Question: Were there security cameras in 1991?

Curly Sue and Belushi stage a fake car/pedestrian collision in a parking garage (that’s why Curly Sue had to hit him), but I think in ’91 a closed circuit camera would have cleared that up. Weren’t we all into hidden camera shows during this era? There was no internet; America’s Funniest Home Videos and Candid Camera were our internet.

Concern: Steve Carell is a vampire

Steve Carell, impervious to the forces of time and age, plays a fancy restaurateur. Someone please hunt down Carell’s Civil War daguerreotype?

Comment: 1991 was the fanciest year ever.

Look at these people in their money-colored music hall dressed like they’re definitely at a benefit concert for some sort of Country Day School.

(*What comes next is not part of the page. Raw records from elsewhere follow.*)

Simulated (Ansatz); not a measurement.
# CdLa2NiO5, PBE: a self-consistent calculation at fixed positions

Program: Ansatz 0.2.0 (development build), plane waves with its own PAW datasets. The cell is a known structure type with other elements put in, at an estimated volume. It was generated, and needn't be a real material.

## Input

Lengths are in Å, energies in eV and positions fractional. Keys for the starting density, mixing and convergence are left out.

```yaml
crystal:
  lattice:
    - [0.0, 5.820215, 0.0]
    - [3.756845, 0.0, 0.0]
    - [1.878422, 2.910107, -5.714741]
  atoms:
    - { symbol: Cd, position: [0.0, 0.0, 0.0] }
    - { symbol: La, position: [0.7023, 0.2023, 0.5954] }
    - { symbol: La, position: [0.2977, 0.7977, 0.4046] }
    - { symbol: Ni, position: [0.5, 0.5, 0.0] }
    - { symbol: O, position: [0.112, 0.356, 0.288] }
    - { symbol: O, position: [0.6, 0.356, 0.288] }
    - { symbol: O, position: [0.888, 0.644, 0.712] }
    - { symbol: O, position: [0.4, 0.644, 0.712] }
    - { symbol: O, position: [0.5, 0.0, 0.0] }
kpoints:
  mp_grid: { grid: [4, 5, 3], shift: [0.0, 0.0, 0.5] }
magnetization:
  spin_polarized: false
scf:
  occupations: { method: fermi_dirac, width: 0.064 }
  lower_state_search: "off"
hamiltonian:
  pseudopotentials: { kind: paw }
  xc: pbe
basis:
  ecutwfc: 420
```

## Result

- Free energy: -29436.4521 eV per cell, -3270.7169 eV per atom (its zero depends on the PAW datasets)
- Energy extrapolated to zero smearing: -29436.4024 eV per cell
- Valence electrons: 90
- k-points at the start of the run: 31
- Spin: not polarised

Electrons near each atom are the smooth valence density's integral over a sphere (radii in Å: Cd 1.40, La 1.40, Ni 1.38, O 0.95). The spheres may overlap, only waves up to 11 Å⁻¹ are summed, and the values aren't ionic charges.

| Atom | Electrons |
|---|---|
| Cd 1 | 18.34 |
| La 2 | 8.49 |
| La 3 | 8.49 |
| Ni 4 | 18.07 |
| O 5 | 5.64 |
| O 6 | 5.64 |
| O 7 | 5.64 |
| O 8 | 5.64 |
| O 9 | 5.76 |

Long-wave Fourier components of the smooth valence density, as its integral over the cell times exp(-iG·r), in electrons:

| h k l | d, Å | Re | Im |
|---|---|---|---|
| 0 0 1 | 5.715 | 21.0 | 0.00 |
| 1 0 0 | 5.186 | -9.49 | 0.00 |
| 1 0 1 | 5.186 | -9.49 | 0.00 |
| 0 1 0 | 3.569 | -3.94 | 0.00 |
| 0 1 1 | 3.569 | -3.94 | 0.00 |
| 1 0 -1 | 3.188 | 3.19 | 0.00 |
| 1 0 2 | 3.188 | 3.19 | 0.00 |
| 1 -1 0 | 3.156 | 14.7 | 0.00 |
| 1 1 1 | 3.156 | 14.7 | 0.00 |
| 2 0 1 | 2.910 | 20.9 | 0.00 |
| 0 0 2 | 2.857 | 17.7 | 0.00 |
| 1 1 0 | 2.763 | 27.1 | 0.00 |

Comment: Calling it: the icy blonde lady who got scammed is going to marry Belushi and be Curly Sue’s new mom.

I think this because Belushi told C.S. that’s who she should hope for as a mom, and because the icy blonde lady looks pensive while she thinks about C.S. at the money-colored music hall.

Concern: a crappy man steals Curly Sue’s ring at the homeless shelter and pawns it.

I just kind of feel like if it was worth money, Belushi (AKA Bill Dancer) should have sold that before making Sue beat a grown man to score a free dinner. Is all.

Comment: THE FIRST CELL PHONE JOKE IN CINEMA HISTORY, maybe.

Remember when cell phones themselves were a punch line, and the joke was that the person who owned it was a Mr. Burns-style mega-millionaire? A phone rings in a restaurant, everybody instantly grabs their giant Zach Morris phones and raises them to their ears. It goes without saying, the restaurant is fancy… 1991-fancy.

Comment: How you know you’re rich and important in movies: an assistant runs alongside you telling you calls and appointments that came in for you.
Question: You know what movie this isn’t?

Different movie entirely.

Answer: Life with Mikey.  (It turns out all of the scenes I thought I remembered from this movie were from Life With Mikey.)

Comment: I will never be rich enough to have a 1991-Rich bathroom.

I love the unnecessary floor lamp and the child-sized house plant.

Question: Did the trailer say this was a movie about going “from rags to riches – and back again!”?

Because that seemed like a really popular trailer tagline for a while there.

Comment: OF F’ING COURSE THE ICY BLOND WOMAN’S NAME IS GRAY.

“Mrs Gray?”, Curly Sue asks.

“No, just Gray” the Icy Blond Woman answers.

Of. Freaking. Course.

Concern: This creepy-ass child’s bedroom.

Curly Sue asks – in the style of a Newsie or a background orphan from Annie – why Gray doesn’t have children because she “has enough dough for lots of them.”

More importantly, why doesn’t Gray have children when she has a fully decorated LITTLE GIRL’S BEDROOM off of her bedroom?

(Also, Gray doesn’t have children because like the sterile modern art in her chilly law practice, she is an empty vessel.)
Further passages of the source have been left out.